Central Cambridge at major flood risk by 2050, warn Greens
Areas as far inland as central Cambridge could be underwater by 2050 if the risk of flooding is not addressed, the city’s Green Party has warned.
In a worst-case scenario, the riverside and north Barnwell areas of Abbey could be flooded along with Chesterton, they say.
The Greens called on the Independent Commission on Climate, set up by Combined Authority mayor James Palmer, to take action to prevent this scenario becoming a reality.
The party’s warnings are based on a coastal risk screening tool produced by Climate Central, an independent organisation of scientists and journalists.
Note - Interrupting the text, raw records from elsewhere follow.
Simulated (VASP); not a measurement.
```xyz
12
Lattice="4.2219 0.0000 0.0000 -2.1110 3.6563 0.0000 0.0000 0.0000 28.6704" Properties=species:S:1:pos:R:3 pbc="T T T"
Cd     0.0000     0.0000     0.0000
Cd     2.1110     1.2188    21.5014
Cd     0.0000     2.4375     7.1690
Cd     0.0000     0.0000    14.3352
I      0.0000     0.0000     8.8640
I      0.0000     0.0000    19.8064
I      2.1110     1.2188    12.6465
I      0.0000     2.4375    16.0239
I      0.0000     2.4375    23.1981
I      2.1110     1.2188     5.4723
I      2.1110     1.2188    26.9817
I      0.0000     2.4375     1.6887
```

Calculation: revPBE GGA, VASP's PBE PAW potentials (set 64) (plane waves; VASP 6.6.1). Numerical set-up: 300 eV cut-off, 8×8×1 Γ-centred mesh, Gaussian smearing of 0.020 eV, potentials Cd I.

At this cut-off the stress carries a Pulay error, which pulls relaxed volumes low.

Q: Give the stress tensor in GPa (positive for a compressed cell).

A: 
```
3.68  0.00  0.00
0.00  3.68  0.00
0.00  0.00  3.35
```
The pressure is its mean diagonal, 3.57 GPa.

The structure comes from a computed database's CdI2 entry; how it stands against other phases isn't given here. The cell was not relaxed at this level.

It used data from a research paper published last year in Nature Communications that suggested global vulnerability to sea level rises was three times greater than previously thought.
Writing to the independent commission, which is due to report in February, the Green Party’s Jeremy Caddick says: “It is known that global warming will result in significant sea level rise in coming decades that will affect a large proportion of the Cambridgeshire and Peterborough area. Will the commission face up honestly to the scale of the threat?”
Mr Caddick, who will stand for the party in Abbey division for the county council elections in May, laid down two more challenges to the commission on addressing the management of peatland and ensuring future development is sustainable.
He told the Cambridge Independent: “Research prepared for Cambridgeshire County Council’s Climate Strategy indicates that the peatland emits nearly as much greenhouse gas as all other human activity in the county. The good news is that our fenland soil can, with the correct management, be turned from a massive emitter of greenhouse gases into a huge sink. Allowing water back into the fens would be part of this, but it would mean a huge change for farming.”
And calling for a reality check on the level of development proposed for the region, his letter recommends that all new homes must conform to carbon neutral standards and that the Oxford-Cambridge expressway is cancelled.
“It is, to put it bluntly, fanciful to pretend that the number of houses being planned for this region can be built sustainably. Will the commission have the courage to say this in the face of entrenched and powerful political interests that stand to gain from development on this scale?” he writes.
Mr Caddick said the party “warmly welcomes” the commission and urged it not to “shy away from pointing out uncomfortable facts and making radical recommendations”.
He said: “We need to think big now, because we are not going to get a second chance.
“This all boils down to a question of political will. Does the commission have the vision and courage to recommend strategies that will actually get to grips with the problem, and do the mayor and the Combined Authority have the will to implement them?”
Mr Palmer has pledged that the commission, chaired by Baroness Brown of Cambridge, Julia King, will provide “what no other local area has: a strong evidence base and a well thought through plan of action, based on local environmental needs”.